Veteran Wall Street analyst and auto industry consultant John Murphy described Carvana Co.'s entry into franchised new car sales as "one of the most disruptive events in US auto retail in decades." The established dealership network, comprising nearly 17,000 stores across the US, has historically resisted change but is now facing new pressures for adaptation.
Strategic Advantages and Business Evolution
The addition of new car sales allows Carvana Co. to tap into the full lifecycle value of a vehicle. Traditional dealerships typically profit from four areas: new car sales, used car sales, parts and service, and finance and insurance. Previously, Carvana Co. was primarily active in used sales and finance. By securing new car franchises, it formally enters the remaining two major profit pools.
Brian Gordon, President of dealer advisory firm Dave Cantin Group, noted that after solidifying its core used car business, Carvana Co. recognized the significant revenue and margin opportunities embedded in the traditional franchise model that its original business did not capture. Furthermore, access to dealer-only auctions could fundamentally alter the dynamics of the used car wholesale market, creating a formidable competitive advantage if replicated with other automakers.
Navigating New Challenges
Despite its market valuation exceeding $70 billion, Carvana Co. faces distinct challenges in new car sales compared to online used vehicle retail. New car sales are heavily regulated by state laws, and franchised dealers are essentially business partners of the automakers. Laws in states like Michigan mandate that new cars be sold through franchised dealers, a point of contention for direct-sales manufacturers like Tesla.

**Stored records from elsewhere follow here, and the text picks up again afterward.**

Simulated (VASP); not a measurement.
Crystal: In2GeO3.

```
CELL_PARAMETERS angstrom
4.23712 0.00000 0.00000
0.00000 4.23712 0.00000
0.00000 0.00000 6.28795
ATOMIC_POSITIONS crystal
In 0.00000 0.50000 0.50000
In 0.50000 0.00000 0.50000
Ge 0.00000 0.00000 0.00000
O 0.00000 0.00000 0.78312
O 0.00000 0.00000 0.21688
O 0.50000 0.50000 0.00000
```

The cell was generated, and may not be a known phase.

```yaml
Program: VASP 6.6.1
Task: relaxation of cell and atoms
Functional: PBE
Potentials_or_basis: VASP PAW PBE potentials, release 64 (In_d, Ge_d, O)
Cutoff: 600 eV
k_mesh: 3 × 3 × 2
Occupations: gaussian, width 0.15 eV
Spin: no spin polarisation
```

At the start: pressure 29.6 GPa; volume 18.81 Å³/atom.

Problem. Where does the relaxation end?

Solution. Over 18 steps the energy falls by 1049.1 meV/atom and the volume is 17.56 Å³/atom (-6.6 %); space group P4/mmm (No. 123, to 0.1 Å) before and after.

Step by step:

Consumer preferences also present a hurdle. Industry surveys indicate that most car buyers prefer a blended online and in-person experience, not a purely digital transaction. Additionally, franchised dealers must comply with extensive manufacturer rules covering facility standards, brand representation, vehicle allocation, and service operations—areas where Carvana Co.'s current infrastructure is not fully developed.
Stellantis has certified Carvana Co. as an official online platform provider, a status that reportedly allows it to build its own branded online sales channels without a third-party compliance intermediary. This distinguishes its operational model from that of traditional dealers. Some within the Stellantis dealer network view the automaker's collaboration with Carvana Co. as a strategic move to address market share challenges.
Stellantis stated in an official response that Carvana Co. is a corporate-owned dealership, similar to large publicly traded dealer groups like Lithia Motors and AutoNation. The company emphasized that it holds all dealers to the same standards and certifies tools and services that enhance the retail network.
The Future Competitive Landscape
Sean Hogan, Chairman of the Stellantis National Dealer Council, acknowledged that Carvana Co.'s rapid expansion into new cars is a major topic of discussion. He believes competition ultimately benefits consumers but noted many unanswered questions about Carvana Co.'s long-term strategy, particularly regarding who will handle post-sale service and maintenance—a critical revenue and customer retention component.
While Stellantis treats Carvana Co. as a standard dealer partner, its core online-first model, supported by a national network of physical locations for vehicle reconditioning and delivery, sets it apart. The company has built extensive infrastructure akin to Amazon's logistics network for vehicle inspection, preparation, and distribution.
Industry consultant Larry Dominique noted that Carvana Co.'s mature digital, physical, and logistics infrastructure gives it an inherent advantage over traditional multi-brand mega-dealers. The company's other six Stellantis dealerships are located in Sacramento, San Diego, Dallas, Atlanta, Cleveland, and Boston, adding to its existing network of over 100 US locations.
A key industry question is whether Carvana Co. will eventually build its own service centers. Analyst John Murphy speculated that the physical locations from the ADESA auction business it acquired in 2022 could potentially be integrated with its new dealerships to create a proprietary service network. With an annual vehicle reconditioning capacity of 1.5 million units—far exceeding its current sales volume—Carvana Co. possesses the scale to potentially develop a large-scale service operation, an advantage most large automotive consolidators lack.